Landfilling biodegradable municipal waste (food, paper, and garden waste), can contribute to environmental problems such as leachate production - liquid that drains or 'leaches' from a landfill.
It also releases methane, a potent greenhouse gas, which can contribute to climate change.
About the Landfill Allowances Scheme
The Landfill Allowances Scheme (Wales) Regulations 2004 (The LAS regulations) came into force in Wales on 1 October 2004 to reduce the amount of biodegradable municipal waste going to landfill sites.

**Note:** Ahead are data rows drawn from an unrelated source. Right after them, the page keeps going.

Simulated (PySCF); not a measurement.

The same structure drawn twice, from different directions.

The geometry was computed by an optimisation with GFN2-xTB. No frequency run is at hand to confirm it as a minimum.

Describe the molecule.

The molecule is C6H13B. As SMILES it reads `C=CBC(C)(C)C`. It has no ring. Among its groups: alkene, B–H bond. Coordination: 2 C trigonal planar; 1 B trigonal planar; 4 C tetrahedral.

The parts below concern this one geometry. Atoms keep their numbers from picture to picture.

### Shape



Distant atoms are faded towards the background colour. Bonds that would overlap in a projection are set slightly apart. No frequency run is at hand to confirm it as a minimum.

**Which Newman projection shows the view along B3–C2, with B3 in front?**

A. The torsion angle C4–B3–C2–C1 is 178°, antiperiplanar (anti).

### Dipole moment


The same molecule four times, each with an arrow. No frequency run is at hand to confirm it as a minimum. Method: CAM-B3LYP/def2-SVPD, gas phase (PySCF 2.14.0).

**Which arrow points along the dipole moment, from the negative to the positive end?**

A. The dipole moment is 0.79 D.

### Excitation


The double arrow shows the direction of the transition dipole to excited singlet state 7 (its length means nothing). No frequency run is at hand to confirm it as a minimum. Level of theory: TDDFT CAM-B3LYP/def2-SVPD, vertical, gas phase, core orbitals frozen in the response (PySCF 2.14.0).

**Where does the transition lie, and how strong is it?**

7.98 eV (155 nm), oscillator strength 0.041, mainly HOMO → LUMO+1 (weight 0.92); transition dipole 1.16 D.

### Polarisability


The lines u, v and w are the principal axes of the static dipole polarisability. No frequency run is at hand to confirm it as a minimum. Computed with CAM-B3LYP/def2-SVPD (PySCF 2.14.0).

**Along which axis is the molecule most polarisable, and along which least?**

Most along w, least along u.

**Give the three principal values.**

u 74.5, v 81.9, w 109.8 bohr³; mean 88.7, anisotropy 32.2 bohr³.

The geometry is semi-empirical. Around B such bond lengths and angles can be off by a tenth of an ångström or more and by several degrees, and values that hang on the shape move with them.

The landfill allowances scheme requires waste disposal authorities in Wales to limit the amount of biodegradable municipal waste that they send to landfill.
The amount that they landfill must be below the allowance that the Welsh Government has allocated to avoid being liable to a penalty.
Landfill Allowances Scheme results
Wales has reduced the amount of biodegradable municipal waste (food, paper, and garden waste) sent to landfill by 80 per cent over the last eleven full years of the Landfill Allowances Scheme.
You can see the results from previous years in the 'Register of the Landfill Allowances Scheme (LAS) in Wales, 2004 onwards'.
Summary of 2015/16 results
Overall, Welsh local authorities sent 170,567 tonnes of biodegradable municipal waste to landfill compared to the 2015/16 Wales allowance of 410,000 tonnes. This is 58 per cent less than the allowance.
This clearly demonstrates work to reduce the amount of biodegradable waste being sent to landfill by local authorities is succeeding.
Individual local authority performance
Blaenau Gwent, Caerphilly, Cardiff, Carmarthenshire, Ceredigion, Denbighshire, Isle of Anglesey, Monmouthshire, Neath Port Talbot, Pembrokeshire, Torfaen, Vale of Glamorgan and Wrexham used the least amount of their allowances (no more than 40 per cent).
This contrasts with Gwynedd, Merthyr Tydfil and Swansea whom used over 75 per cent of their allowances.